All images © Parisa Azadi
Through her journey to rediscover her native Iran, Ones To Watch winner Parisa Azadi provides an intimate portrait of survival and joy
Born in Tehran in 1986, amid the Iran-Iraq war, Parisa Azadi’s childhood was caught between the innocence of family gatherings, picnics and play, and the persistent presence of fear, violence and grief. When she turned eight, her family emigrated to Canada, leaving behind a dark chapter in Iran’s history.
The transition to the West was difficult for Azadi, who felt the “heavy burden“ of becoming part of a new minority with a fractured identity. As a student, she sought answers to the complex issues of her upbringing, studying politics and sociology, but it was photography that she credits for giving her a voice.

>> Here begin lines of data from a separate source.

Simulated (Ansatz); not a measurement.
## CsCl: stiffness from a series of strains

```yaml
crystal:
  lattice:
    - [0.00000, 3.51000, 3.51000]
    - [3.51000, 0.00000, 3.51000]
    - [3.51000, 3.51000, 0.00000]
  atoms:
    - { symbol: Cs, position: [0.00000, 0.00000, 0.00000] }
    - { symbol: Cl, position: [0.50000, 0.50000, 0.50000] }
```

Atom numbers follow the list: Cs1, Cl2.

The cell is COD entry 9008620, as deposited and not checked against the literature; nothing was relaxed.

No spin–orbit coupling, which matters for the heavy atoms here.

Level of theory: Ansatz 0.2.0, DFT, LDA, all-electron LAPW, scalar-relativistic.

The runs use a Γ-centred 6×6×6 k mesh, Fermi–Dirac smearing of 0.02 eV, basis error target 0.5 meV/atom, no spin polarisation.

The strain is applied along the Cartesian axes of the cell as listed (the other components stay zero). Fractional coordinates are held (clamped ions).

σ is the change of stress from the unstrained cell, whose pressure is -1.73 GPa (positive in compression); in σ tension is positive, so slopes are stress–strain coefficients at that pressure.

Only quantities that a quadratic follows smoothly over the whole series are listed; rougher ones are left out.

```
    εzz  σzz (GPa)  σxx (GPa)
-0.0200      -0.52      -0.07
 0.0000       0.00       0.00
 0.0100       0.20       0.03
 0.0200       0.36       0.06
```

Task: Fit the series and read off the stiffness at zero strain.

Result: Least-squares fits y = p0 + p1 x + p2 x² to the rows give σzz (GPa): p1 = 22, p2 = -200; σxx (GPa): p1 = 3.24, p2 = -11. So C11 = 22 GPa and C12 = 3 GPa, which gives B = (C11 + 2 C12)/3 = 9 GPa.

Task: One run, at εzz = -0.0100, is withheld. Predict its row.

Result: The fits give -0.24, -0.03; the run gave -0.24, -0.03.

“I have a complicated relationship with language,” Azadi says. “I stopped speaking my mother tongue for many years because I had so much shame. I learned English to survive, but grew up resenting it because people constantly corrected how I spoke.” Over time, photography allowed the artist to communicate her experiences and understand her position in the world. “I’m interested in examining the inside and outside forces that affect marginalised communities and what this violence does to people over time.”
Straddling the line between insider and outsider has shaped Azadi’s work over time, leading to a recent shift away from traditional photojournalism. In the past, she reported on broken systems – such as the social and economic impact on the African American community in New Orleans after Hurricane Katrina, the missing and murdered Indigenous women in Canada, and gender-based violence in Uganda. However, in 2015 she pivoted from news to focus on the Middle East, forcing her to navigate policies of censorship and surveillance.
In Ordinary Grief, Azadi embarks on a personal and political reconciliation with Iran after 25 years of self-exile. Centring the lives of ordinary citizens, she describes quiet moments and reflective gestures as people desperately try to create new futures for themselves against all odds. Lingering on scenes of care, celebration and camaraderie, Azadi offers an intimate portrait of survival, illuminating humanity’s impulse to seek joy and cling to hope during treacherous times.
“In Persian lore, we often say grief is a familiar place,” explains Azadi. “Yet Iranians are very resilient and resourceful people. They don’t allow these things to define their lives. Despite all the tragedies, I didn’t want to paint Iran as a dark, bleak place.”
“I sought moments of serenity, celebration and ritual in the shadows of perpetual grief,” she continues. “The photographs mark the passage of time as they document physical, emotional and political limbo: they question what it means to long and to belong.”
“Iranians are very resilient and resourceful people. They don’t allow these things to define their lives. Despite all the tragedies, I didn’t want to paint Iran as a dark, bleak place”
Azadi’s practice is built upon meaningful interactions and genuine relationships. Close friends and acquaintances opened up their lives to her, sharing stories and giving her “a deeper understanding” of the country. As political tensions continue to build with the recent uprising against the Islamic Republic system, the future of Iran remains uncertain.
“The urgency of Azadi’s voice immediately struck me,” says photographic artist and curator Bindi Vora, who nominated Azadi for Ones to Watch and first encountered her work earlier this year at Photo Kathmandu. “Her works raise crucial questions around how surveillance, activism and uprising are discussed, often seen through the lens of political limbo and the burden of grief.” Azadi was also nominated by Debsuddha, Sarker Protick and Ronny Sen.
Many people in Azadi’s photographs continue to face severe economic stagnation. While some have left the country seeking a better life, others who stayed have lost their jobs, livelihoods and, in some cases, their lives.
“Iran is going through big changes, and the meaning of this work is changing,“ she says. “The work began as a love letter, but it’s becoming a farewell. I knew these moments in Iran were incredibly fragile, and making this work allowed me to hold on and let go.”